A beginners guide to value investing

Buffettology: The Previously Unexplained Techniques That Have Made Warren Buffett the World's Most Famous Investor - Mary Buffett, David Clark

I just clicked on Mary Buffett's name on Goodreads and discovered that she is actually the author of quite a large number of books, and each of those books has the name 'Warren Buffett' somewhere in the title (though in reality there are only four books). To be honest with you I am not really sure who Mary Buffett is because she is not one of Warren's children, nor is she his ex-wife (who is dead, by the way) but from what I can remember when I read this book she is connected to him somehow (if not simply using his name to make it appear that she is connected with the self-made billionaire so as to sell more books).

What this book does is that it explores Warren Buffett's strategy of investing in companies that are undervalued, a term known as value investing, at a point in time when the company is going 'cheap': when the value of the shares in the company are significantly less than the actual value of the company. The problem is trying to work out whether a company is undervalued or not, and also having the spare capital to invest. Warren's strategy has worked for him, which is why he is now a billionaire, however we must remember that there was also a lot of luck and guess work on his side.
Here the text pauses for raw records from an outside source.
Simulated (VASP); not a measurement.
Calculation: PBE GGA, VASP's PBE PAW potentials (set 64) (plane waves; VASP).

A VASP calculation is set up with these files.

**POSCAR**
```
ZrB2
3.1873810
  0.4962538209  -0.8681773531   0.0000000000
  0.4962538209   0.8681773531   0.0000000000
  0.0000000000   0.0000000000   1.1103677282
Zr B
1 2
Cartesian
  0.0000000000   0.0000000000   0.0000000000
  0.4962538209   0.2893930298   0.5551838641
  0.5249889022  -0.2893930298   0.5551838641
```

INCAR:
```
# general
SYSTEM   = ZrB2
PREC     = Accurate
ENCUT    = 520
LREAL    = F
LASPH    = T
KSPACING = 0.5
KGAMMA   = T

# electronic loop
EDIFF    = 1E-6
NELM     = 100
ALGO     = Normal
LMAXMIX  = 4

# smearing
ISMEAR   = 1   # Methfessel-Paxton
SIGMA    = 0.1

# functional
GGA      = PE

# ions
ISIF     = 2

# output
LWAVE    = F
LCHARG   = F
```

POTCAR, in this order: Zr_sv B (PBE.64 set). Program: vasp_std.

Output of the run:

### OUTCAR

The issue that I had with this book was, well, first of all it suggested that I wanted to be a billionaire, which, well, I don't because, well, I really do not think that having lots of money is really going to make my life any better (though having money would be a benefit because it means that I could quit my job and then go back to university and self-fund my way through it, which at this stage I cannot). The other issue that I have with the book was the calculations that were being put forward, and these were using a term call 'future value' which is a vague figure at some point in the future which only comes about through predictions and speculations. My biggest issue with the market is that it tries to make concrete some future point that may not come about, yet people will hold onto those suppositions as if they were true.

There are a lot of theories that abound as to how the market works, and my theory is basically that it doesn't. In fact my theory is that the stock market is nothing more than a mathematical illusion that exists simply because we want to believe that it exists and is efficient because we want to believe that it is efficient. In fact, the whole basis of the market is that it exists on confidence, and if nobody had any confidence in the market then the whole system would collapse. In fact this has come about numerous times, and they usually end up with names like Black Friday, Black Tuesday, well, actually any day with the world black in front of it. The sad thing is that when a market (or even a particular stock) crashes in that way it is usually us poor sods that are left standing around holding our dicks in our hands as the wealthy elite run off with all of our money, and all that we are left with are a bunch of worthless pieces of paper.

That is all a share is, and in a way it is no longer even that, and that is a piece of paper that represents ownership in a company, (and also the right to vote at an annual general meeting). In the end if that company collapses in a heap of debt, then in that piece of paper (or the representation of that piece of paper) is absolutely worthless. However, the problem is that we need to prepare and we need to use our resources wisely, which means investing it in as many ways as possible, whether it be through a superfund, or directly as I tend to do it (because getting money out of a superfund, even when you are entitled to it, can be nigh impossible – just ask the guy that sits next to me at work).